The post below came to us from Alex Potter, a photojournalist who traveled to Iraqi Kurdistan in 2014. She shares her story about meeting young Kurds who were crossing Kurdish borders, on their way to defend their hometown of Kobani against ISIS.
Crossing Borders to Defend Kobani
by Alex Potter
Traveling with members of the PUK (Patriotic Union of Kurdistan) and the PKK (Kurdistan Workers’ Party), we wanted to avoid Erbil and the surrounding area, dominated by the opposing KDP (Kurdistan Democratic Party). These were just the first of many acronyms I learned in Iraqi and Syrian Kurdistan; for though the Kurds are united in their call for independence, they have deep internal divisions.

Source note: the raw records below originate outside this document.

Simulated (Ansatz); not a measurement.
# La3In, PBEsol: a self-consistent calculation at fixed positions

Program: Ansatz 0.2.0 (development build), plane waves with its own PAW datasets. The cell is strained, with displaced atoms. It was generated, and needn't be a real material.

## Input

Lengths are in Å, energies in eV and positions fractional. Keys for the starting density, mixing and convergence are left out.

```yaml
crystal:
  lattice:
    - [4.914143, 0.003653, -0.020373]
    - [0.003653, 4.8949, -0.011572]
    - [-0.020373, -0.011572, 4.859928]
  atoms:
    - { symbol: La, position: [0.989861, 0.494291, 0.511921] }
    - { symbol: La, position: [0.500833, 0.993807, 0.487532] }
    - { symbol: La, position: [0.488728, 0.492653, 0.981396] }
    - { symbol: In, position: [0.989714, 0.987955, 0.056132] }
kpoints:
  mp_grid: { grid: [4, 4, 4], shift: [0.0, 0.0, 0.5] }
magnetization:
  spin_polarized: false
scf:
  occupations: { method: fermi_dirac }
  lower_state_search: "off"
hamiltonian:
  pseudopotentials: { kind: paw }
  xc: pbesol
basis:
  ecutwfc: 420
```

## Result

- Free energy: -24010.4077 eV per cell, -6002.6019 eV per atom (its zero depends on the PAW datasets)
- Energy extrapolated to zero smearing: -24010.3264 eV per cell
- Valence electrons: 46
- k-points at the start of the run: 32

We arrived to the nearly-invisible mountain hideaway – each shack made of sacks of sand, rocks, or potatoes, highly insulated, and covered in mud and dried local grasses. On that dark and rainy night, four young Syrian Kurdish men trekked into camp, determined to return to their hometown of Kobani to fight ISIS.
The Kurdish version of a forward operating base served one purpose – to welcome guests coming and going to various fronts in the Kurds latest war. In the history of Kurdistan, there have been many wars.
The young men were only four of dozens of Kurds who cross the Tigris River each day, fighting just one small step in their battle for peace and independence.